He said technical details of the maritime corridor are being discussed with Israel and the United Nations.

Christodoulides has also spoken with UN general-secretary Antonio Guterres about the structure of the humanitarian aid to Gaza.

The idea is to bolster humanitarian relief provided to the Gaza Strip by importing large volumes by ship rather than the limited deliveries by truck through the Rafah crossing with Egypt.

But the Cypriot president gave no time frame for when a maritime operation may be up and running.

“We should not apply timeframes.

“What matters is that specific discussions on the initiative of the Republic of Cyprus – an initiative acknowledged by the international community – started on technical details,” said Christodoulides.

He said he contacted German Chancellor Olaf Scholz on Thursday, “we are moving toward the implementation stage when all the data is in place”.

Cyprus argues its proposal enhances the role of the European Union as it is the nearest member state to the Middle East.

“The initiative sends a message we want action, not just words, to show that we are a pillar of security and stability in the region,” said Christodoulides.

Foreign Minister Constantinos Kombos visited Tel Aviv on Thursday to discuss the Gaza initiative.

He told reporters Friday: “The security of the cargo is intertwined with the security of Israel, without whose consent there can be no corridor.”

Supplies of water, electricity, fuel and food were cut off to the impoverished and densely populated territory in the aftermath of the October 7 Hamas attacks.

The health ministry in the Hamas-run Gaza Strip says relentless Israeli bombing since then has killed more than 11,100 people in the Palestinian territory, mainly civilians and many children.

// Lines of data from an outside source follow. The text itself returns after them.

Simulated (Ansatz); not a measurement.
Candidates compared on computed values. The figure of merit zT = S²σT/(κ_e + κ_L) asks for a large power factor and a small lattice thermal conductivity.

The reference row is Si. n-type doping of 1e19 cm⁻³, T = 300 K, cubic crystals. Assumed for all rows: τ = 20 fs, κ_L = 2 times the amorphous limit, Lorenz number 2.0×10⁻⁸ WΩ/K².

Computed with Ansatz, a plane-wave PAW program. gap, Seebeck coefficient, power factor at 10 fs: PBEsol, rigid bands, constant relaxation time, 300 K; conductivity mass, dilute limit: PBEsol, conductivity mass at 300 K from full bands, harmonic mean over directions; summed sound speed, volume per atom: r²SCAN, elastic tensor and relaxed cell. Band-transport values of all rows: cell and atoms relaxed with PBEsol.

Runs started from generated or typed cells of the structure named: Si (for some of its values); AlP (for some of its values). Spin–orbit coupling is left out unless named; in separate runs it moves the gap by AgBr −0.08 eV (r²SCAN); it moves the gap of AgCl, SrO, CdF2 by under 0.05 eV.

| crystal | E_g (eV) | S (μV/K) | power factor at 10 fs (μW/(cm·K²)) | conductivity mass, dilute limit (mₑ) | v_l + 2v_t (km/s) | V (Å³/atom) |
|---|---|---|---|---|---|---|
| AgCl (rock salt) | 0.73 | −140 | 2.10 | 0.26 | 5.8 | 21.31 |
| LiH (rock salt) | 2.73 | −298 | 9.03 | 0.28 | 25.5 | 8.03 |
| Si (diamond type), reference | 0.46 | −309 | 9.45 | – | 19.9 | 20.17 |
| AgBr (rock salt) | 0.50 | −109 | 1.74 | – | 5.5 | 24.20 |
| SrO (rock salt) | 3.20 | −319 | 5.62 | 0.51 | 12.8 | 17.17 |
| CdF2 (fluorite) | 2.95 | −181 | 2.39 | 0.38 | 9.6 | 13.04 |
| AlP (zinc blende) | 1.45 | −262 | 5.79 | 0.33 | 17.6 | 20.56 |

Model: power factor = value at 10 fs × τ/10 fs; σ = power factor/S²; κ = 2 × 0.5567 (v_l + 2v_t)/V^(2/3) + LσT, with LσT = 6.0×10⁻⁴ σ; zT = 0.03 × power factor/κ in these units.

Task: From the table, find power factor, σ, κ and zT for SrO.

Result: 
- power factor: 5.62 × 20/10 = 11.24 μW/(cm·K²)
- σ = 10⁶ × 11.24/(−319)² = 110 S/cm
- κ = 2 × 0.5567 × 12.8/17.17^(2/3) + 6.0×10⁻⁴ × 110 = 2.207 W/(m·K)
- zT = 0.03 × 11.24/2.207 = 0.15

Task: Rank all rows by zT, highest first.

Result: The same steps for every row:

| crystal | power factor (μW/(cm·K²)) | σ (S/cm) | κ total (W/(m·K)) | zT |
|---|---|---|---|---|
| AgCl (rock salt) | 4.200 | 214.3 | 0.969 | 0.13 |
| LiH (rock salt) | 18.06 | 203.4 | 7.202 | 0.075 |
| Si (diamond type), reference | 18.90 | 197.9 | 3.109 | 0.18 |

Under Nicosia’s plan, aid would be collected, inspected and stored in Cyprus and then sent to Gaza on vessels checked daily by a joint committee including Israel.

The vessels would be accompanied by warships to a designated spot identified on the coast of Gaza, from where it would be sent to a safe, neutral area.

Cyprus has also served as a transit hub for foreign nationals evacuated from Israel since the Hamas incursion on Israel that Israeli officials say killed 1,400 people, mostly civilians.